Apple Macintosh computers of the 1990s came with a system ROM containing an Open Firmware implementation and the Mac Toolbox required to start the operating system. In many cases this was on a SIMM-like daughter board, and it would have been a true ROM that was unable to be reprogrammed. This is not the end of the story though, and [Doug Brown] set out on the trail of a Flash-based ROM module allowing the firmware on these machines to be updated.

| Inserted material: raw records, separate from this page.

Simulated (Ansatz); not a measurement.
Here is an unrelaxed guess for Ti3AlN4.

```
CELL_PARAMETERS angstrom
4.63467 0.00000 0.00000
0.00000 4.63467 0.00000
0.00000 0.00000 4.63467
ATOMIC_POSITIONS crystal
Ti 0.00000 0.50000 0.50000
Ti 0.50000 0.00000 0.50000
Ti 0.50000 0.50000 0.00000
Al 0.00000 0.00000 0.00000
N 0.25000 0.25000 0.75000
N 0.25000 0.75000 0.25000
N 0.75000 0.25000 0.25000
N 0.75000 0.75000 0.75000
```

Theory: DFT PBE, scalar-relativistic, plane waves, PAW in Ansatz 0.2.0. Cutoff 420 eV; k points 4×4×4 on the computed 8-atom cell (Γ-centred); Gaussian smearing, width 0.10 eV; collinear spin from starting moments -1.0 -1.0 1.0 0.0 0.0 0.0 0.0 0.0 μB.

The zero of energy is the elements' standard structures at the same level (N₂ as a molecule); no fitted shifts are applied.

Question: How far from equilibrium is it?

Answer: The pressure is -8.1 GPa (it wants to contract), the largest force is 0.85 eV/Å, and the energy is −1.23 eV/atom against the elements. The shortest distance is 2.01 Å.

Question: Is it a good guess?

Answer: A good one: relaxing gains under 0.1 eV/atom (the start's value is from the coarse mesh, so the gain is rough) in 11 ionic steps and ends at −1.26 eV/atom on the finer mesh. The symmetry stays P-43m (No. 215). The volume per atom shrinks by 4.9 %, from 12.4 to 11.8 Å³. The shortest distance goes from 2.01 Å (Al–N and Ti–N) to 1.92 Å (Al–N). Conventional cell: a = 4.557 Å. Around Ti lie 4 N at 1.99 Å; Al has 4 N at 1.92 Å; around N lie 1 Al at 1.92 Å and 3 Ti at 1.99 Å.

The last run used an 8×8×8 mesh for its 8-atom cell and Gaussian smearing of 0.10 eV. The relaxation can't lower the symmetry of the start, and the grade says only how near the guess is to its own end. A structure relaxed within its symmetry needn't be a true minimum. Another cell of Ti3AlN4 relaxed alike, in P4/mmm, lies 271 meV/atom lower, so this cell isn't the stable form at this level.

The trail was warm thanks to an Apple developer utility found on a secondhand Mac prototype, allowing ROM flashing. A little disassembly allowed a list of valid IDs to be made, and this info coupled with a bit of reverse engineering from online photos of a real Apple Flash ROM from the ’90s allowed a new board to be created with four Am28F020 chips. He can now flash at will, with such oddities as running ROMs from different machines with the “wrong” startup chime. It’s an interesting little piece of 1990s Mac trivia, settled.
This isn’t the first time we’ve peered at Apple ROMs, indeed some of the older ones had plenty of Easter eggs hidden within.
A lot of this is well out of my depth but boy this is crystal clear writing. Seriously this is an example of really good technical writing. Punchy and concise topic sentence, clear and logical narrative.
And proof it wasn’t written by an AI :) AI has yet to make a detailed *and* accurated technical write ups that can be read by the cavemen and is not full of BS.
Ahh. He can finally get the startup sounds “in tune”. It always was horrible when the boot sound sounded out of tune during a song on the speakers.
Flasher Mac… #snigger
It gets my vote too – knuck knurr!
Hmmmm. The possibility of installing BeOS on PPC Macs that didn’t support it?